Cook Computing

Laterooms, GC, and Mono

April 28, 2006 Written by Charles Cook

I just noticed a post by Tim Anderson on Laterooms.com gives up on Mono which is worth reading if you're thinking about designing something to run on Mono. Laterooms migrated their site from PHP to .NET using Mono on Linux and suffered major memory management problems when they went live, reported in this post on the Mono list. Tim's post has a recent comment by Gavin Hamill of Laterooms which suggests that garbage collection in Mono is not yet at the same level as Microsoft's implementation:

The core cause appears to be Mono's non-existant garbage collection - well I say non-existant - it features the Boehm algorithm which as I understand is intended as a helper for C coders...

...We expected the runtime to compact + optimise this memory use. It did not; whoops. Had we known Mono was so poorly featured in this dept, we surely would have implemented a disk-based cache strategy...

...Including only Boehm in an 'enterprise' product is insane - isn't half the point of higher level languages like C# that you don't need to think about dull issues such as memory management? I thought we left that behind with C...

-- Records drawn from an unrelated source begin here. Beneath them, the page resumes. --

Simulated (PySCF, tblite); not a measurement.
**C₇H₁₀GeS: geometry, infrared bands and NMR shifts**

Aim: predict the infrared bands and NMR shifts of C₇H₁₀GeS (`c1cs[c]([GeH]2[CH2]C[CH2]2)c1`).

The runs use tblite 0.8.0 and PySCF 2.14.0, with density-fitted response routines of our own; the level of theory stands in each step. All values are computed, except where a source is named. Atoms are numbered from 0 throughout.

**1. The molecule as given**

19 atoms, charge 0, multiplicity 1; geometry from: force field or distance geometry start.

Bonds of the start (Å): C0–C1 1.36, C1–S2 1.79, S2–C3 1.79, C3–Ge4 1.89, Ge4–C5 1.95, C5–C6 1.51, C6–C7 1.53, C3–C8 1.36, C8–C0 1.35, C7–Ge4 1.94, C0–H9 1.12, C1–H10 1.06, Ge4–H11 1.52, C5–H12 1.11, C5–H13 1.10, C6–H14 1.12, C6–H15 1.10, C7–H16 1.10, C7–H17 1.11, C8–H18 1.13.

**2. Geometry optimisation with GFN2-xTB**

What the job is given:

As it happens I was involved in some discussions last year about whether the .NET part of the application I work on could run on Linux using Mono. Nothing came of this, mainly because it was perceived there were too many unknowns surrounding the use of Mono, for example intellectual property issues. If in some hypothetical scenario we had ported to Linux using Mono then at least we would probably have detected any garbage collection issues during the intensive load testing we perform before going live with a release - some of our tests drive servers at full load for several weeks - if not at the prototyping stage. Gavin Hamill hints that their performance testing was maybe not as extensive as it should have been:

Functional testing went well (as did the limited performance testing) and live-day came.

At least they were able to move to Windows and .NET without too much trouble.